I made an early wake-up call on channel one this morning, just at sunrise. After coffee, fruit, and muffins we gathered on deck. It was an absolutely lovely morning! The sea was flat calm, the sun lit up fluffy clouds behind us and south of us and to the west we admired the impressive silhouettes of the huge volcanoes of Isabela Island. Naturalist Walter was on the sky deck and I was on the bow in front of the bridge. We pointed out soaring sea birds (the most interesting ones being the endemic dark-rumped petrels) several flying fish and a half dozen fur seals that were heading onto shore after a night’s fishing. Then, at 7:05 a.m., our first officer Victor spied a pod of a couple hundred common dolphins leaping and splashing to the northwest and turned the ship towards them.
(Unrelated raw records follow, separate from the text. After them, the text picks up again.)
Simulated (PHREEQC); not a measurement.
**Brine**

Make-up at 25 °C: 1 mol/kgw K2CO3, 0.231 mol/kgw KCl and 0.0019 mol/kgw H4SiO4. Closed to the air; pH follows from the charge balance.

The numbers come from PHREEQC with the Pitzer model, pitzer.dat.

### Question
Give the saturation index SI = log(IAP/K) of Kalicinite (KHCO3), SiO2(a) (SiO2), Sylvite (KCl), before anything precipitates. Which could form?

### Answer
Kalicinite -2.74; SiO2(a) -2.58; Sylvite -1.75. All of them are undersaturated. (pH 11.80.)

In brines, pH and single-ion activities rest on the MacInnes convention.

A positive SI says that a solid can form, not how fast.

The dolphins leapt high and splashed down, their cream and gray flanks flashing in the sun. We followed them at a distance and tried our best to snap photos while they were mid-air. Contentedly we filed into the restaurant for a hearty breakfast, and later crowded into the bridge as we crossed the Equator from north to south. We blew the ship’s horn and some of us did the limbo under a red, yellow, and blue line (like Ecuador’s flag) that the guides playfully held for us. I passed out “I crossed the Equator” pins and we are now all officially “shellbacks.”
Captain Garces had his boson drop anchor at the base of the dramatic cliffs of Punta Vicente Roca, Isabela. This large island, shaped like a seahorse, is bigger than all the other islands in the archipelago combined! We explored the area by Zodiacs, counting sea turtles, spying our first flightless cormorants and photographing large “hoards” of marine iguanas and swimming sea lions.
We returned to the ship and donned our snorkeling gear then boarded the Zodiacs and motored into a calm bay where we found dozens of sea turtles. Really, this snorkeling outing was marvelous! There was an incredible concentration and variety of wildlife in the water with us! I have mentioned this before about Punta Vicnete Roca: but where else on earth can one snorkel with animals from 4 different orders? Mammals (sea lions and fur seals), reptiles (sea turtles and marine iguanas), fish of dozens of species (king angels, harlequin wrasse and big fast mackerel) and birds (penguins and cormorants) were all swimming, feeding, and resting all around us!
After lunch and our much appreciated siesta, naturalist Jonathan gave us a talk about the Human History of Galapagos. Once the afternoon had cooled off we boarded the Zodiacs and headed into the coast for a dry landing on the barren lava shores of Fernandina Island. As soon as we began our walk on the pahoehoe lava we were amazed and delighted by the amount of life to be seen and photographed here. Marine iguanas rested on the rocks and were returning from feeding in the sea, the ever charming sea lions nursed pups and snoozed, and flightless cormorants dried their feathers in preparation for the night. As we completed our hike and prepared to come back by Zodiac to the ship, the sun set in a blazing orange ball of fire.